Joe Doakes from Como Park emails:
In Medieval times, the monks in the monastery received offerings freely given by church-goers and the monks distributed that money to the poor, called alms. Naturally, the smell of free money brought hordes with their hands out. Monasteries invented a new job title – Almoner – for the guy who decided which poor got the money. With limited funds to distribute but unlimited demand for funds, the Almoner was charged with separating the Deserving Poor from the Undeserving Poor.
In modern times, we’ve lost that distinction. We’ve mostly replaced charity with welfare given regardless of worthiness, effort, or responsibility. “Make bad choices, get free money” provides no incentive to repent, to change, to grow in wisdom and maturity to become a self-sufficient and productive member of society.

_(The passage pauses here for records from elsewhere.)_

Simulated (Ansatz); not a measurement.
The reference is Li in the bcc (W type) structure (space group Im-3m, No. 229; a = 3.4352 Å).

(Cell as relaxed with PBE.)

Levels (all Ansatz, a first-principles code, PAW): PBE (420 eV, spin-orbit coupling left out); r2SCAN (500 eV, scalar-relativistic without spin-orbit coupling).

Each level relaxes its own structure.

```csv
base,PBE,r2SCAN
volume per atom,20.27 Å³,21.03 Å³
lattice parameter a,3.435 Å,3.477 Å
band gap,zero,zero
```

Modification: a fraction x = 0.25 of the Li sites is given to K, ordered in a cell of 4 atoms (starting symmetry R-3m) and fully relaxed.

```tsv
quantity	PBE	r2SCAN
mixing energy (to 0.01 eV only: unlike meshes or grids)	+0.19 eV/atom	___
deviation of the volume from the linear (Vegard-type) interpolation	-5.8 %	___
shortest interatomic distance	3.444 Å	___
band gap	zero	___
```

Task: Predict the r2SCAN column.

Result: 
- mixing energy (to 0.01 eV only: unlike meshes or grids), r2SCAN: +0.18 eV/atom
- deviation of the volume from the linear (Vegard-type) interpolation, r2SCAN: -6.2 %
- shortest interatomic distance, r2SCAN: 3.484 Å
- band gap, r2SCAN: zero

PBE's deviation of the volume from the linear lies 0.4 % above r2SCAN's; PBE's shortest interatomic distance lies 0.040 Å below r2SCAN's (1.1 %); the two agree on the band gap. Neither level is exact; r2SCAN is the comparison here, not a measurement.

The Salvation Army is a religion formed 150 years ago in the back streets of London to minister to the wretched poor. Its motto is “Blood and Fire,” recalling the Blood of Christ and the Fire of the Holy Spirit. They’re always one of the first on-scene after a natural disaster, bring comfort to those who have lost everything. I’m not a member of their church but for years, I’ve made a point of donating at the red kettles to the point that I won’t shop Target during the holy days because Target banned the Salvation Army whereas Wal-Mart welcomed them.
But this year, the Salvation Army is struggling. They’ve insulted their donor base. The big-shots forgot my donation was not payment on a debt I owed to them, my donation was a gift freely given. There aren’t as many people ringing bells outside stores and I’m not as eager to give money to an outfit that preaches woke liberalism instead of traditional Christianity. The leadership blames the misunderstanding on a statement by its Social Justice Committee which right-wing media have blown out of context. I ask: “Why does a Christian religion so fundamental its motto is “Blood and Fire” even HAVE a Social Justice Committee?” They’ve lost their way. They forgot their core mission, their reason for existing, the reason people give them money.
Disband the committee, renew your organizational focus on saving souls and alleviating suffering, and the donors will come back. Leave social justice to the politicians.
Joe Doakes
I interviewed a Salvation Army rep on my show a few weeks ago. He, like a lot of rank and file in the Army, pointed out that the Army is not partisan, and has to deal with social issues as they come to them; that being said, a lot of rank and file in the Salvation Army were un-thrilled by the way the natonal HQ handled things.
I still support the Salvation Army, and I hope. you do as well.